The Impossible Faith by James Patrick Holding, Xulon Press, 2007
Christianity is often wrongly labeled a baseless faith, believed in the absence of evidence. Richard Dawkins and other peddlers of tomfoolery have made that claim for years, so it's excellent to see books available like The Impossible Faith (TIF), which convincingly argues that Christianity succeeded primarily because of the overwhelming evidence - mainly the resurrection - that backed up the teachings of Jesus and his disciples.

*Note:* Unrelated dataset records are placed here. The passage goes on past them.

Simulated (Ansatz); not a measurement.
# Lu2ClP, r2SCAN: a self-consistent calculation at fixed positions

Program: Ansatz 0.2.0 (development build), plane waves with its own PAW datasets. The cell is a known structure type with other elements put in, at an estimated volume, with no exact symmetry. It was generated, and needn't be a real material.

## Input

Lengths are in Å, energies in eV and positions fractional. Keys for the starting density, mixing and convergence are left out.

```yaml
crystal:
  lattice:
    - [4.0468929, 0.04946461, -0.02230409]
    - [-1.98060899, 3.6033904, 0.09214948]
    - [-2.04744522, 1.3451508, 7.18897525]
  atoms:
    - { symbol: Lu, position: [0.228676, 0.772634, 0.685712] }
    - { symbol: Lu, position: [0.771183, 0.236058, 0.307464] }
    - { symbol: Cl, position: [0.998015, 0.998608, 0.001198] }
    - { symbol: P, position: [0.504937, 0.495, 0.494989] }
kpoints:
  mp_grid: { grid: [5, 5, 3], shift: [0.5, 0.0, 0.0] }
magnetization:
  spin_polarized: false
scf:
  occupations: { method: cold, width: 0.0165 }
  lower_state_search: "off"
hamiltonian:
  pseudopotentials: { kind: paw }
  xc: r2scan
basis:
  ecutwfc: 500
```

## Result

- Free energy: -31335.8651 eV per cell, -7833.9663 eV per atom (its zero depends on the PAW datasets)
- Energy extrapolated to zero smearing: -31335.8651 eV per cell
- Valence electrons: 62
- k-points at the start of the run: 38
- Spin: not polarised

The book serves essentially as a primer on the social world of the Bible and it's aimed at an audience badly in need of understanding - average American Christians. After finishing TIF readers will have an easier time contextualizing difficult passages, for example, Jesus' teaching in Matthew 12:49-50 to forsake family if necessary. To the modern mindset such a command doesn't make much sense, but in light of the fact that identity in the ancient world was determined by which social groups individuals belonged to, the significance isn't as difficult to see. And as I mentioned recently, understanding events in context is an important part of fending off bad skeptical arguments.
My favorite chapter, however, consists of a discussion about Christianity's uniqueness. Skeptics have an irritating habit of treating all religions as if they are equal and easily dismissed. "What makes Christianity so special?" is the typical cry, and in my teenage years I couldn't give a good answer, which is probably the case for many new Christians. Holding answers by succinctly comparing Christianity with three of it's major competitors, Mithraism, Mormonism and Islam, illustrating just what makes the faith so special. Parenthetically, Holding's comparison does much to debunk the idea that Jesus was somehow copied from another ancient deity.
The online version of the book contains an argument that I find particularly interesting. Potential converts to Christianity in the first century were encouraged to test its claims. Why would the founders of a fledgling religion encourage people to try to debunk it's claims if they were making things up? As Holding puts it,
As if the apostles weren't making things hard enough for themselves by making extraordinary and testable claims in a social environment where it was difficult to keep secrets, they increased the odds significantly by actively encouraging people to check out their claims. Encouraging people to verify claims and seek proof is a guaranteed way of ensuring that your fledgling cult is a flop - unless, of course, those claims hold up under the scrutiny that your encouragement will undoubtedly generate.
But perhaps the best thing about TIF is the response it has elicited from critics. They would undoubtedly deny the strength of Holding's argument, but the fact that the brains of the modern atheist movement have responded since the book's initial release in 2004 says a lot. I don't think the rebuttals count for much, since they amount to "well, other ancient religions had a tough time too!" But I think reading TIF and the rebuttals, particularly Richard Carrier's book-length attempt, is well worth it.